The olfactory assault has gotten so bad on one stretch of the Lower East Side street — between Allen and Eldridge — that New York magazine has named it “The Smelliest Block in New York” in its latest issue.

The reek of stagnant water, rotting produce and rancid meat has become so overwhelming, the magazine compares it to the infamous stench of the old tenement days of the 1800s.

Residents agree they’re are living in a nightmare for nostrils.

“I won’t deny it,” Rami Sayed, 25, a student and neighbor, told The Post. “Sometimes, it smells like a dead body or dead rats. It’s a mix of fish, sewage and rotting vegetables.”

A visit to the area quickly proves that the offending stretch of Broome Street is to odor what Broadway is to theater and Wall Street is to money.

Although the block is being gentrified with trendy shops, it is still plagued by a wafting stench that the magazine calls “ripe and outlandish.”

“To walk down Broome on an August afternoon is to spend a few minutes confronting the idea of dying, rotting and smelling,” the mag says.

The Post was able to quickly confirm the findings, as people who spend time living and working on the block agreed with the putrid putdown.

“It does smell out here,” said Anthony Tu, 32, who owns a pet-supply store. “We just moved here, and it’s bad. We call 311 all the time, but what can we do?”

The biggest question on the block is: What’s causing the stink?

Guesses vary. Tu said one reason could be that water on the street gets into big cracks and doesn’t drain. The water is especially odorous because food trucks are brought to the street every night to be washed down.

“I put Pine-Sol on the street every day, but it doesn’t help,” he said.

The magazine also points the finger at one particular produce and meat shop, Yu and Qiang Trading Inc.

Although New York magazine couldn’t pinpoint the source with certainty, it names that business as a chief suspect. The mag even brought an odor expert to the establishment.

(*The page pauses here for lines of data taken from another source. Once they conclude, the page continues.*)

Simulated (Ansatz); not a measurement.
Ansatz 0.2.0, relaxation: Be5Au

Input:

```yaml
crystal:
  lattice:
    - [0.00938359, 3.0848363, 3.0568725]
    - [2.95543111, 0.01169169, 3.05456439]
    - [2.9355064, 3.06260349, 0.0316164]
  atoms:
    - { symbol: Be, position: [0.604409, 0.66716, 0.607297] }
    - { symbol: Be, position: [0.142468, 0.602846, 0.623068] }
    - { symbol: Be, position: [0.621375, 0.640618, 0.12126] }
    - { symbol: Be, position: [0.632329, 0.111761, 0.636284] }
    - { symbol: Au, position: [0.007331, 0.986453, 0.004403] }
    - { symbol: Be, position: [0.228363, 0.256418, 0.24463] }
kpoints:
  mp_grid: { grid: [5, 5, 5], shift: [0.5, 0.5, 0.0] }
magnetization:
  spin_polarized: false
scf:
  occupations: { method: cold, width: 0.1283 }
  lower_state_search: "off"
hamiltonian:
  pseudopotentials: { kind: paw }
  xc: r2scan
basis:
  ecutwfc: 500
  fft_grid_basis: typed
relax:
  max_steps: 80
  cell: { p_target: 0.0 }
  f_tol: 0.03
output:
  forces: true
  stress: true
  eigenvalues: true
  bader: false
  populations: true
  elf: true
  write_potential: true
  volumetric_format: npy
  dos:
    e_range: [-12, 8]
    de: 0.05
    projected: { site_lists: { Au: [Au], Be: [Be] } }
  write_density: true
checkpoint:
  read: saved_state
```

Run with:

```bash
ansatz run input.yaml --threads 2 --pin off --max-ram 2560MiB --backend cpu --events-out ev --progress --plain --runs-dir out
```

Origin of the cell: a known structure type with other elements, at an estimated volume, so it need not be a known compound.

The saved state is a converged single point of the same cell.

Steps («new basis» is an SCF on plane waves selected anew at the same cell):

He reportedly yelled, “Ay-yi-yi! Wow! Oh, boy, oh boy!” when he smelled the place.”

Neighbors agree the shop is malodorous.

“During the summer it’s bad. The produce arrives in boxes with ice and it melts and smells,” Tu said.

Ken Chen, manager of Yu and Qiang, denied his business was the big stinker.

“Hey, it’s a part of life here. You can’t change it,” he said, before quickly adding, “There is no one single source.”